Mueller raids anger Trump
10 Apr 2018
President Trump expressed his anger yesterday at raids made against his personal attorney Michael Cohen.
The FBI’s seized communications between Trump and Cohen — as well as documents related to a $130,000 payment to Stormy Daniels, the adult-film actress. The raids were said to be part of the long running Mueller investigation into Russian meddling into the 2016 election. Worryingly for markets, digesting what this means for Trump’s future and for the stability of his administration, President Trump also repeated his attacks on Jeff Sessions, attorney general, who recused himself from the Mueller investigation last year. Furthermore, when asked why he had not fired Mueller, Trump left the door open saying “we’ll see what happens” and that “many people have said, you should fire him”.
Xi Jinping speech
President Xi Jinping, in a major speech at the Bo’ao Forum for Asia, has promised to further open up Chinese sectors to foreign investors and to lower import tariffs on goods including cars. Given the recent barrage of tariff threats from the US, President Xi’s speech struck a somewhat conciliatory/welcoming tone, promising that China “will enter a new phase of opening up.” Though this was a repeat of previous pledges, Beijing's willingness to push ahead with reforms, despite the current trade standoff with the US has nevertheless helped to soothe market concerns of growing protectionism. Indeed, Chinese restrictions on foreign automobiles has been one of the major gripes of the incumbent US administration, with President Donald Trump tweeting yesterday how China's 25% tariff on US cars was not free trade but "stupid trade". However for those looking for further detail on the Chinese administration’s new reform agenda and a potential implementation timetable, including financial sector reforms, the speech was thin on detail.
BRC retail sales monitor
The British Retail Consortium (BRC) reported that on a like-for-like basis, the value of retail sales were up 1.4% (yoy) after having risen 0.6% in February. Meanwhile, total retail sales values were up 2.3% (yoy) in March, following February's 1.6% increase. However this improvement in the figures is down to the timing of Easter with the Easter shopping weekend falling partly into March this year whilst it stood fully in April last year. Indeed the BRC said that the positive distortion from the timing of Easter pushed sales up by “over 15 per cent during the holiday week” compared with the rest of the month “only just making up for a sub-zero performance at the start of the month”. The poor weather as the ‘Beast from the East’ struck was the driver of the poorer performance across the earlier part of the month. Stripping out weather and Easter timings (which will plague the April numbers too), it is likely that, with the household cash squeeze set to ease over the coming months, we will see an improvement in consumer spending momentum.

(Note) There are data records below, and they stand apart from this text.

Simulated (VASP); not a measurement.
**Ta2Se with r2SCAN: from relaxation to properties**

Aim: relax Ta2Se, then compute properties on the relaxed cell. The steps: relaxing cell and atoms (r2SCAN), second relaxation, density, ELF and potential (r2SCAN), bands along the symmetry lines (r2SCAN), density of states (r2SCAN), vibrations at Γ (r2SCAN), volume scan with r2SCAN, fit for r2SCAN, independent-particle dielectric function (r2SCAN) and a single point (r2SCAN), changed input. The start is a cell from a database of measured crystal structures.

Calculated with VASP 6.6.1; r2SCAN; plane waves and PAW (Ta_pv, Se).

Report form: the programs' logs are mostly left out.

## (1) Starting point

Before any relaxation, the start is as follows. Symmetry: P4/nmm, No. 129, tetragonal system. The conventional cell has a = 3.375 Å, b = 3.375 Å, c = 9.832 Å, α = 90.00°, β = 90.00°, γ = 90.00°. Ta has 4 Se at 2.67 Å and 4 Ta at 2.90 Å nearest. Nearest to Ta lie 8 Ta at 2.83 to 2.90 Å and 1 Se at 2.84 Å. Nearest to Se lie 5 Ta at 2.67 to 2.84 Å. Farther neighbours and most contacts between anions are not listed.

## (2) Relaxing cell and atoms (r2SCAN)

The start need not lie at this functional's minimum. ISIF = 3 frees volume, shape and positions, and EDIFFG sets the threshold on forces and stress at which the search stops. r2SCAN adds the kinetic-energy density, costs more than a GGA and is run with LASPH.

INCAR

IRES REIT: In the driving seat to acquire 128 apartments in North Dublin
Yesterday IRES said that, after its selection as preferred bidder by the vendor, it has entered into non-binding heads of terms to acquire 128 apartments at The Square, Hampton Wood, in Dublin 11 (North Dublin). Completion of the acquisition is subject to, amongst other things, completion of due diligence, board approval and exchange of contracts. The asset is a new development of 82 two bed (average size 719 sq ft) and 46 one bedroom (average size 485 sq ft) apartments, with 128 car parking spaces. Of the apartments, 24 have been fully furnished, with the remainder complete with white goods and flooring. The apartments have been finished to a very high standard, with energy ratings ranging from A2 to A3. The apartments are very well located, close to Dublin’s M50 orbital motorway, the airport and a range of major employers including PayPal, Ebay, Dublin City University and IKEA. They are also c. 1.5km away from Charlestown, where IRES owns 235 apartments.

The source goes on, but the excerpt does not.